Ever since we’ve been children attending classes in elementary school, teachers have always told us to get the bigger picture and know all the facets to a situation. We’ve investigated, proposed, and examined different projects, experiments, and events, all to understand what is true and what is not. Yet, as we get older, what we initially think is right, tends to stay set in stone no matter what information comes our way. Some lose their natural instinct to be a skeptic and take what they see first as what is right. Yet, being skeptical is probably one of the biggest skills to keep our heads straight with what’s going on around the world today.
There’s a lot that goes on around this world, but if there’s one thing that we can all agree upon, people have very strong opinions. No matter whether it’s about something as small as which soda tastes the best, or something as impactful as politics or human rights. We all have opinions, albeit some aren’t that solid, and in today’s age, we have platforms where we can easily express them to the entire world to see. Facebook, Twitter, Tumblr, and YouTube seem to be some of the most popular vehicles for one to express their opinions, and also to gain new knowledge. People of all nationalities, genders, sexualities, ethnicities, religions, and more find places to project their own personal beliefs and opinions to the world, and can potentially cause arguments and debates. Though I’m not saying that we should keep our opinions to ourselves, in fact, I’m all for a good, educated, post on social media. However, I need to put an emphasis on the educated part. We have so much information that could be at our fingertips, yet many choose to ignore what we have access to.
Every single day, a new tragic event might occur or a juicy piece of news might be surfaced, but there’s always going to be multiple sources of information on it. However, a recurring trend that seems to be occurring is that people see one source and take it as the full truth, weighing any new piece of evidence against the first that they’ve heard using it as their most “valuable” source. Going off of this, there are many people who tend to be stubborn, and choose not to see the big picture in events that really need to be looked at closely (ex: hate crimes, police brutality, politics, and even celebrity gossip). In theory, it might seem illogical and you would think that you’d never do that, yet there are so many instances where people’s pride and natural stubbornness act as roadblocks to prevent people from seeing what’s really right.

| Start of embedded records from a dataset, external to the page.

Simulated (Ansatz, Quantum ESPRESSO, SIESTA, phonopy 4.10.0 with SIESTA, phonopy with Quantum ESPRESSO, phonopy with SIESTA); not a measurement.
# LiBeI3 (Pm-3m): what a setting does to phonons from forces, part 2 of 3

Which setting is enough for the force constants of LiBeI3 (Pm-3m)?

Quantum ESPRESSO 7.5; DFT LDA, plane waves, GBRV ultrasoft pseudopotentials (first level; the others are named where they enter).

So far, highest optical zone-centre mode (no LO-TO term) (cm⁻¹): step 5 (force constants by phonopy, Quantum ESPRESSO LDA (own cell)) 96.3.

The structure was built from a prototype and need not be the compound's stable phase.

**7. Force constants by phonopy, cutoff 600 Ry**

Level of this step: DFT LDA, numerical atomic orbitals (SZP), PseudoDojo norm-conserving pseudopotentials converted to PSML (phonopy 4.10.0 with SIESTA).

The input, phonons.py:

For instance, in the United States, there have been many different events in the last year that have generated quite a large amount of attention from the media and people around the globe. That has proved to be both good and bad. We’ve gone through the protesting in Ferguson, instances of police brutality across the country, and most recently, the case of Sandra Bland’s death in custody. All over different social media feeds, I’ve seen different Mary’s and John’s lightly express the fact that “Policemen are not ever at fault or else they wouldn’t be in uniform” or that “these protesters are all being thugs”, yet there’s a potential problem with this. While some might have positive intentions behind what they say, they quickly take the first thing they hear, use it as a primary source, and shout it out to the world, ignoring anyone who corrects them. In all honesty, there’s ultimately difference between being ignorant and being difficult. There’s no point in taking something as it is at 100% if there’s no verification involved at all. Being skeptical and looking for more information about an event or idea that’s got multiple, distinct sides to it is probably the best way to develop a solid opinion on what you ultimately believe is right.
Social media has proven to be a double edged sword. The use of these platforms ensures the mass spread of information to people all around, (hopefully) educating them about what the truth is around the world. However, it’s what people do with this information, whether it be reliable or not, that they ultimately develop into an opinion that ends up sticking with them. This is why being skeptical and not accepting what you hear first is so valuable today. Questions are everything, a real lifeline in the grand scheme of things. We can utilize them easily in order to fully gain an understanding of what the situation is at hand to lead us down new pathways to more, solid information versus what we see others comment on Facebook or Twitter. I’d hate to sound like an uptight adult, but being knowledgeable, and questioning what’s given to you is going to get us in the right direction when it comes to developing opinions and ideas on what’s going on today.